Young People Ask
How Can I Resist Temptation?
◼ Karen is at the party for no more than ten minutes when she sees two boys arrive carrying several large paper bags. What’s in those bags is no mystery. Earlier, she had overheard the same boys saying that there would be “lots of booze” at this party. Karen didn’t mention that to her parents, of course. She told herself that the boys were just joking. After all, there were supposed to be some adults in this house—somewhere.
Suddenly, Karen hears a familiar voice behind her. “What are you just standing there for, you party pooper?” Karen turns to see her friend Jessica clutching two freshly opened bottles of beer. Jessica holds one right in front of Karen’s face and says, “Now don’t tell me you’re too young to have a little fun!”
Karen wants to refuse. But the pressure to accept is more powerful than she expected. It’s not about the alcohol. It’s just that Jessica is her friend, and Karen doesn’t want to come across as a party pooper, as Jessica called her. Besides, Jessica’s one of the good girls. And if she’s drinking, then what’s the big deal? ‘It’s just a beer,’ Karen tells herself. ‘It’s not like taking drugs or having sex.’
WHEN you’re young, temptation comes in many forms. Often, it involves the opposite sex. “The girls at school are aggressive,” says 17-year-old Ramon.* “They like to touch you and to see how far they can go with you. They won’t take no for an answer!” Deanna, also 17, has had a similar experience. “One boy came up to me and put his arm around me,” she says. “I punched him in his arm and said, ‘What are you doing? I don’t even know you!’”
You too may face temptations, and it may seem that the pressure just won’t let up. As one Christian put it, “temptation is like a continuous knock at your door that ignores the Do Not Disturb sign.” Do you hear that knock more often than you’d like? For example, do any of the following tempt you?
□ Drinking alcohol
□ Taking drugs
□ Looking at pornography
□ Engaging in immoral sex
□ Other ․․․․․
If you checked off any of the above, don’t conclude that you’re just not cut out to be a Christian. You can learn to control wrong desires and to resist temptation. How? It helps to recognize what’s behind temptation. Consider three factors.
1. Imperfection. The inclination to do wrong is common to all imperfect humans. Even the apostle Paul—a mature Christian—candidly admitted: “When I wish to do what is right, what is bad is present with me.” (Romans 7:21) Clearly, even the most upright person will occasionally become aware of “the desire of the flesh and the desire of the eyes.” (1 John 2:16) But dwelling on enticements to do wrong only makes matters worse, for the Bible says: “Desire, when it has become fertile, gives birth to sin.”—James 1:15.

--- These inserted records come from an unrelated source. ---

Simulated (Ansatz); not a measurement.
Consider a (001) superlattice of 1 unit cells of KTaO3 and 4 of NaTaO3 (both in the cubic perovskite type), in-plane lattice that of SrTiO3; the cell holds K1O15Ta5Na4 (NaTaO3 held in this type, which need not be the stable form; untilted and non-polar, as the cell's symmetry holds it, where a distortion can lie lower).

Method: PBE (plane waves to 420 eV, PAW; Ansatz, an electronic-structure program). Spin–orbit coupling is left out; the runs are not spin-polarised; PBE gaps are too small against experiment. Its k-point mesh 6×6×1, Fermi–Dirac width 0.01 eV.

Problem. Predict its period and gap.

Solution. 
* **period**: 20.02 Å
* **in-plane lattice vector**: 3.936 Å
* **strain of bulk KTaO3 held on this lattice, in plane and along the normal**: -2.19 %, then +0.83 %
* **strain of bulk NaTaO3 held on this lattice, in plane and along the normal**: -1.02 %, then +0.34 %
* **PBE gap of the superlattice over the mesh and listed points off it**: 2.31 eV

2. External influences. Temptation is everywhere you look. “At school and at work, people talk about sex all the time,” says Trudy. “On TV and in movies, it’s always made to seem so glamorous, so exciting. You rarely see the negative consequences!” Trudy knows from experience how powerful such influences can be. “I thought I was in love at 16,” she recalls. “My mother sat down with me and told me that if things kept going the way they were, I would end up pregnant. I was horrified that my mom would think such a thing! Two months later, I was pregnant.”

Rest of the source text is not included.